Description of the Painting
The picture comprises various fruits and vegetables that represent the different seasons. It is an oil painting with lots of fruits, vegetables, and flowers. Looking closely into the portrait, you will realise that all these vegetables, fruits, and flowers show a portrait of the Holy Roman Emperor Rudolf II. According to art analysts, they feel that Arcimboldo wanted to showcase the different seasons, evoke humour, and pass on a political meaning especially based on the selection of the fruits.
Other analysts feel that the portrait shows perfection in nature's balance and harmony during the emperor's reign. The painter had a unique style of making his work using fruits and nature. His artwork is filled with puzzles, riddles, and bizarre. In most of his paintings, you will see human heads with other objects or items. He loved to evoke humour and puzzles. His style was majorly on mannerism.
Background on the Artist
Giuseppe Arcimboldo was a painter from the Renaissance period. He is most famous for his portraits made of fruits, vegetables, flowers and other objects. His paintings are often called "trompe l'oeil" or "three-dimensional paintings" because they look like they are three-dimensional. Arcimboldo was born in Milan in 1527 and died in 1593. He was a court painter for Emperor Rudolf II, and he also painted portraits of the emperor himself. In this particular painting, the portrait has pears, gourds, apples, cherries, wheat, artichokes, corns, chestnuts, figs, olives, pomegranates, pumpkin, cabbage, peapods, and other beans. Roman mythology has different gods that people pray to, depending on what they want.
Meaning of Vertumnus
Vertumnus was famously known as the gods of change, growth, and seasons. It also signifies gardens, fruit, trees, and nature. One of Vertumnus's biggest flex is adjusting his form with his power and how he wanted to. He often went to seduce Pomona, the goddess of fruit and abundance in Roman mythology. Vertumnus disguised himself when he went to seduce Pomona, and people say that he warned her of the repercussions of rejecting an upcoming suitor.

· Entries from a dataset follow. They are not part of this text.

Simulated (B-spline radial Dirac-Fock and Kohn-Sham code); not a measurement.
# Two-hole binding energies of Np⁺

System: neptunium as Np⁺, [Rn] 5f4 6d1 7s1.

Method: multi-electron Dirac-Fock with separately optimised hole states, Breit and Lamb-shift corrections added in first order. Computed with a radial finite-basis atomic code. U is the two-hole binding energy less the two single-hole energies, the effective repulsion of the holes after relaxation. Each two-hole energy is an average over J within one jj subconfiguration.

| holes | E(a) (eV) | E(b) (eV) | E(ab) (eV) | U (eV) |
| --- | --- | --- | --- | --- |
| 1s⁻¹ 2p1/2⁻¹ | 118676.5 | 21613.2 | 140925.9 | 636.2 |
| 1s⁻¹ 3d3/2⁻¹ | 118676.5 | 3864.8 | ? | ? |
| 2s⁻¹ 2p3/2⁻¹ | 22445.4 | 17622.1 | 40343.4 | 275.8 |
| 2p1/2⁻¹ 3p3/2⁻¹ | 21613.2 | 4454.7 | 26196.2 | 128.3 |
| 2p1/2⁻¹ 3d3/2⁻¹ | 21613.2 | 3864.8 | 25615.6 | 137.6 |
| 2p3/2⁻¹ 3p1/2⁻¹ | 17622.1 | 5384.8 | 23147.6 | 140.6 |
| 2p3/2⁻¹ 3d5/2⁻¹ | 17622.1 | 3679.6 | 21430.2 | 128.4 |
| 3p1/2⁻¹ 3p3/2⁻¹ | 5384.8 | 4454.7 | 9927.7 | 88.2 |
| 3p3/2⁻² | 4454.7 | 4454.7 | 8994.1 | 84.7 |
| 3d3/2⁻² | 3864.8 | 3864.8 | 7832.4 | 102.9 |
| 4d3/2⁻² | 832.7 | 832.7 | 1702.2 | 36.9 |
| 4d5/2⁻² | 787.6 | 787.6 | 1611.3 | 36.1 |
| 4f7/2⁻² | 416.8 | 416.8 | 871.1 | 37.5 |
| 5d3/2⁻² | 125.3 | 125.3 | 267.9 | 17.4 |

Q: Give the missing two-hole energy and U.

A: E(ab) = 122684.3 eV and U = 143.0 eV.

Related Artworks by Arcimboldo
Some of his other famous paintings include Summer (1563), Spring (1573), Four Seasons in one Head (1590), The Jurist (1566), Water (1566), and the Allegory of Summer. He was a talented artist that loved painting people's heads with a deeper meaning, using fruits and nature items. Once it was completed, it was given to Rudolf II. Thereafter, its ownership shifted to the Swedish army. Today, you can find it at Skokloster Castle in Sweden.